Noting record-low approval ratings, the President’s increasing hesitation to actually do the work required to run the government and the President’s decreasing hesitation to use the most important global position of power to benefit himself, the White House has announced that a compromise deal is in the works. The administration will concede no actual legal argument on the recent immigration ban, but if it is reinstated, the President has offered to give free Trump Steaks to anyone detained at an airport as a result. The legal strategy is being referred to as the, “Banking-on-American-Islamophobia-to-Win-Out-in-the-Public-and-the-Courts” defense. It is being referred to by opponents as “More evidence Trump lacks even a basic understanding of government operations.”
“Believe me, this deal is gonna be big, believe me, big for these detainees, believe me,” said the President as he watched Tucker Carlson Tonight, muttering, “bigly” and “come on” over and over again like a broken-down WestWorld drone. Then Paul Ryan, recovering from a full corpectomy and a guest on the Tucker Carlson Tonight program, implied President Trump was very generous for offering such a deal before concluding that the legal experts questioning the value of Trump Steaks in the immigration process were anti-refugee hypocrites, and that Ryan’s family should start looking him in the eye again.
Critics have asserted that not only does the ban overtly target Muslim immigrants, but also that arriving refugees, temporary visa holders and legal US residents were unlawfully detained without legal counsel or access to a phone by Customs and Border Protection. Trump voters and ban-supporters have elatedly argued in favor of the bill, saying with glee that it not only overtly targets Muslim immigrants, but also that arriving refugees, temporary visa holders and legal US residents were detained without legal counsel or access to a phone by Customs and Border Protection.

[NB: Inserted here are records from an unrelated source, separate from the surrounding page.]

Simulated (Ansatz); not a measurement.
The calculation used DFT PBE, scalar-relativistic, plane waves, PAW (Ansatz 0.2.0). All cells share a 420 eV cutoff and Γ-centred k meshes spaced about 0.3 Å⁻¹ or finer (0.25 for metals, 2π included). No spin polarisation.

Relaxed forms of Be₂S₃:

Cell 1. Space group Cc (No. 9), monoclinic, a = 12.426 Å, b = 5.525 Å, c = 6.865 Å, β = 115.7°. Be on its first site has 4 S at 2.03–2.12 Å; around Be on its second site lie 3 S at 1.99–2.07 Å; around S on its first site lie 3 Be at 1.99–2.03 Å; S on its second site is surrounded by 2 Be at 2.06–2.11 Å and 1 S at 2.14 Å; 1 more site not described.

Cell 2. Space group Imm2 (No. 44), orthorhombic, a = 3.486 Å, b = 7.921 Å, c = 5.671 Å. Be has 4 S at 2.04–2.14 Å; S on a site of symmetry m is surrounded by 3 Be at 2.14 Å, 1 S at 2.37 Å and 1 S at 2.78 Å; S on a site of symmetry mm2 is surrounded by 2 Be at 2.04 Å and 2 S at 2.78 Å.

A memo leaked by a “so-called” Department of Justice employee, whose body was recently found in a Siberian lake with the word “traitor” branded onto his forehead, includes details sure to have some Americans worried. While the President has stated repeatedly the steaks would be free, the new executive order would actually see the federal government buying the steaks from the Trump Organisation at a cost of $175 per steak. When asked about this by reporters, White House Press Secretary Sean Spicer angrily licked the empty inside of his 19th pack of today’s Big Red ration, gulped down a Big Red gum smoothie for more time to disappoint Trump and the rest of the U.S., was bad at his job for two and a half minutes and then coped with his shame by screaming at the next reporter to ask him a question.
Story Update: At time of press, House Speaker Paul Ryan’s wife and children are still unable to make sustained eye contact with their now-gelatinous patriarch.